Let me just start this post out with something that some of you have already noticed: comments are open. Feel free to put your two cents in, add a link, share your perspective. And why are comments back open here? Because it's time . . .
My obsession, inquiry, into stories continues. And part of that has been to open back up to folks around me. I've been reading blogs again, and twittering, putting a huge revamp of my blogs into motion, preparing to fold them all into one so that I can better communicate, and be open to communication from others, and increase transparency into the different aspects of my living, as well as increase unification. I'm even responding to emails, and answering the phone more often than not.
For a while, for a few years, I shut down to most stories. I didn't want input, didn't want to hear other folk's stories. I'd woken up to the fact that we're all screaming chimps, and for a while, I had to shut everything and everyone out til I could get a better sense of what the heck was going on.

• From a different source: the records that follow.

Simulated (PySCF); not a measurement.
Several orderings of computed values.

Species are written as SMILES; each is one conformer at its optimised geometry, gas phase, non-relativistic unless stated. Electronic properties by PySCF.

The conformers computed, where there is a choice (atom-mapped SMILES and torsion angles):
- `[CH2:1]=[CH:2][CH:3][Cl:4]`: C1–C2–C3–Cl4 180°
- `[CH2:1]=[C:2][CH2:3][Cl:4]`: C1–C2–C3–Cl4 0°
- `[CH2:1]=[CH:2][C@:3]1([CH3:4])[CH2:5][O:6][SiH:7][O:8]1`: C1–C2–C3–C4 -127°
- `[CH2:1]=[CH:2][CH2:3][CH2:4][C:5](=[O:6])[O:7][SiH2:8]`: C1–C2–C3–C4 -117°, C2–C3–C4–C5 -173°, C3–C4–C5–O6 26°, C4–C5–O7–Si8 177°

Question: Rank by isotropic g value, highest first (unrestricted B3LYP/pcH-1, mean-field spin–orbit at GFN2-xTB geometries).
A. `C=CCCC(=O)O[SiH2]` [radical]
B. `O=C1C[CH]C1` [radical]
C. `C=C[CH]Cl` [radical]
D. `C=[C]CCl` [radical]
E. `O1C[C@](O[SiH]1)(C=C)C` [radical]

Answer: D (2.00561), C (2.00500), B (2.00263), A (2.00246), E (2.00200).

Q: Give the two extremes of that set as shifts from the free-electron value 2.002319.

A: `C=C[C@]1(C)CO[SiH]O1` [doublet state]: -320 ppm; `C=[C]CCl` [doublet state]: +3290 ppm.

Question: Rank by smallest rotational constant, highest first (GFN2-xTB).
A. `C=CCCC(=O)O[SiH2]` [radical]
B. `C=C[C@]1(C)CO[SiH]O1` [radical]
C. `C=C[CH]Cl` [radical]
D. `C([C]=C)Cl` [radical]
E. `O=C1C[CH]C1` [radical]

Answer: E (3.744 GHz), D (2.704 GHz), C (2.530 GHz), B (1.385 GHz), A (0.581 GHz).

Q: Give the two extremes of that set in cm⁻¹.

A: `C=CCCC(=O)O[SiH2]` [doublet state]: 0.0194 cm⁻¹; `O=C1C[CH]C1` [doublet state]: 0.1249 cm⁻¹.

What I came to understand was that I held some false beliefs around what I have to do, what is necessary. I believed that if someone spoke to me, I had to listen, and that it was rude not to answer the phone, or return emails. I had serious problems with the word No, as in saying no thanks to folks, and moving on, or saying no thanks by simply remaining silent.
I came to realize that there are lots of folks who like to scream, who are either oblivious to the fact that they're screaming or who revel in their noise level, think it's funny or pithy or unique. And I also realized that all I have to do if I don't like the screaming is walk away, or turn away, or simply hit the delete button.
Do you think this sounds simplistic? Really? How often each day do you do things you don't want to? Spend time and energy with people you don't want to be with? Do things out of obligation, fear, because that is what nice, decent, mature people do? I understand why you do it, even though you don't want to, because when I stopped, people got very, very, very piss*d off at me.
I discovered that needy people will cry that you are mean and withholding for not listening to them, doing things for them. Aggressive people will insist you've misunderstood them. Angry people will blame you for their rage, say that you've made them mad. I discovered that opting out was a lot harder than I ever imagined, and came to a deep understanding why this is so.
Human culture (and all cultures, sure) is built on interdependency. Things are built interwoven one into the other, and it's very difficult to separate yourself out. I tried. I tried to leave. But in order to eat, you have to work. In order to work, you have to work for or with other folks, and in order to do this, you have to fit into their acceptable worldview in some way. No one will give you cash for being crazy. Not really.
And again, this may sound simplistic, but I found that the secret to this was simply walking away from the angry, the needy, the aggressive. And as I left, they screamed that they'd make me pay, that they'd refuse to give me things, that they'd make survival, one way or another, difficult for me. But I discovered that I'd rather die alone and broke and hated than to continue to seek or accept assistance from a screaming chimp. And for a long time, it was just me and the kitties here listening to the crickets. And I got used to the quiet. And found a lot of solace and depth and Yes in the silence.
And then in the past few months, an awareness of something magical, amazing, quiet, practical began emerging: I'm making a living, both financially and emotionally, slowly slowly surrounded by more and more folks who take a stand to live the Yes, who laugh at how full of sh*t we all are, and who are less interested in DRAMA and more interested in stories. If you think they are the same things, look again. They are radically different, even as maybe they reflect similarly from within the spectrum of consciousness.
But of course, I could be wrong about all this. Maybe enlightenment for me was just one more step further, some sort of deep rejection of this interdependency. Maybe the solution was to go out to the front lawn, lay down, and not get up. But instead, with this realization of connectivity, I went out and got a job, a regular 8-5 cubicle job, which I'd never had before, and which I loathed, but which has turned out to be profoundly awakening in terms of what is and isn't needed for survival.
I discovered what I'm not done with in this living called Katherine. I still have story to live out, with writing and growing food and tending animals and letting go of the rest of the patterns and sharing what I know and making folks laugh and applauding when I find someone flying and soaring and making magic. I need other folks to survive, and found that I want to pour my energy and time and love and effort into these magical folks and what they're trying to do in their living. And little by little, some of these magical folks turn and see the Yes in this living called Katherine, and pour their energy in, which creates more energy in me, which I in turn pour into more folks of Yes. Magic!
And I'm okay with all of it, the Yes and No and chimps and magic and pain and cash and meds and kitties and the delete button and answering a million billion emails. What Life wants, I want. And I trust that what is in front of me is Yes. Always. Even as I acknowledge that I also have the choice to say no thank you. And opening up comments is part of that. If a screaming chimp shows up, all I have to do is delete. But I don't mind. Because the Tribe of Yes will also show up, and say howdy, and plant a flower, and sit for a spell and have a cup of joe.
Hello, Tribe of Yes. It's good to be alive, isn't it?